Article Preview
TopIntroduction
The data warehouse (DW) continues to increase in importance as the core foundation of any Business Intelligence (BI) strategy. The DW and BI market reached $10.8 billion in 2011 and continues to be a top priority for CIOs (Demirkan & Delen, 2013). A data warehouse is a special type of centralized data storage facility in a distributed organizational information system which consolidates and integrates data from many different sources and presents it in an aggregate format to support decision making activities of middle or higher-level management personnel (Inmon & Hackathorn, 1994).
An Operational Data Store (ODS) is a crucial component of many DW architectures. It acts as an immediate staging area to store integrated data from different transaction systems prior to ETL (Extract, Transform and Load) processing on the centralized data warehouse (Sujitparapitaya et al., 2003). Data warehouses can be mission-critical enablers of organizational and inter-organizational strategic information systems such as Customer Relationship Management (CRM) (Cunningham et al, 2006). Other examples where a data warehouse can support the business strategy include Business Process Management and Supply Chain Management (Ariyachandra & Watson, 2010). The distributed nature of data warehousing architecture requires that any change in the source data at distributed locations in the network be propagated to the central DW via the ODS on a regular basis (Yang et al., 2011). The amount of traffic that is added to the network due to update propagation activities depends upon the propagation method used. Propagation can be accomplished either in real time or after a time lag which typically is the case with data warehousing (Doka et al., 2011; Inmon, 2000).
Though the contribution to the overall network traffic is likely to be less in the delayed batch mode, its usefulness is diminished by the fact that it can potentially result in a temporary and unknown amount of discrepancy between the warehouse data and the data at the source nodes. This discrepancy may not, however, be problematic provided its amount remains within pre-specified and known limits. While real-time processing is what the BI industry is moving towards due to increased requirements for organizational speed and agility, the infrastructure requirements for real-time information using data streams and in-memory processing can be prohibitively expensive for many organizations. Hence, it is beneficial to look for ways to optimize the traditional delayed mode of data delivery.

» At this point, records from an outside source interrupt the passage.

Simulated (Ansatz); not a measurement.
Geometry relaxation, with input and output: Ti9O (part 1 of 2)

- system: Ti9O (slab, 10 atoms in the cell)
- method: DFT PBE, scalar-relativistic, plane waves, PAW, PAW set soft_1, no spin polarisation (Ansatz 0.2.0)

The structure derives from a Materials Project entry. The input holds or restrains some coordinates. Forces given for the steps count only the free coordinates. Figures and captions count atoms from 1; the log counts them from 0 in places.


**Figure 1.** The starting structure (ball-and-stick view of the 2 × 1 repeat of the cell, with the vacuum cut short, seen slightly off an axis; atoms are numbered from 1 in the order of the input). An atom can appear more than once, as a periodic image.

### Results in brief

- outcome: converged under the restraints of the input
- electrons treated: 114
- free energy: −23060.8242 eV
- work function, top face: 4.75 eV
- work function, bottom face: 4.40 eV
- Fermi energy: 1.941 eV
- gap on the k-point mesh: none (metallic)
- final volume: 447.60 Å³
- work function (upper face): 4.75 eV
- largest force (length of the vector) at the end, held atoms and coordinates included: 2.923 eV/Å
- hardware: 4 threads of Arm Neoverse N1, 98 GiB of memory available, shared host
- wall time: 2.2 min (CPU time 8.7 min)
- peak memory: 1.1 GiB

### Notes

Most DW research tends to focus on optimizing server processing and storage once the data has already arrived in the DW (Cundius & Alt, 2013), but there seems to be a lack of research that accounts for network reliability and/or latency in the context of ODS and DW. Overall performance of a DW system can be impacted by overloaded nodes on the network that connect all the sources of DW data (Doka et al., 2011). Network reliability can be impacted by natural disasters such as the Great East Japan Earthquake of 2011. Network reliability can also be caused by intentional actions like a Denial-of-Service attack or unintentional events like faulty hardware, software, or configuration errors.
Network latency due to congestion on the Internet continues to be a problem. According to Cisco, the amount of data being transferred over the Internet (667 exabytes in 2013) is growing faster than the ability of the network infrastructure to carry that data (Demirkan & Delen, 2013). While newer networking technologies (like high-speed Metro Ethernet) can resolve many WAN congestion issues, high bandwidth circuits are not available everywhere. Furthermore, there are very large differences in network reliability levels in developing countries (Chandra et al., 2012). It cannot be assumed that every ODS or data warehouse has data sources with high-speed network capabilities.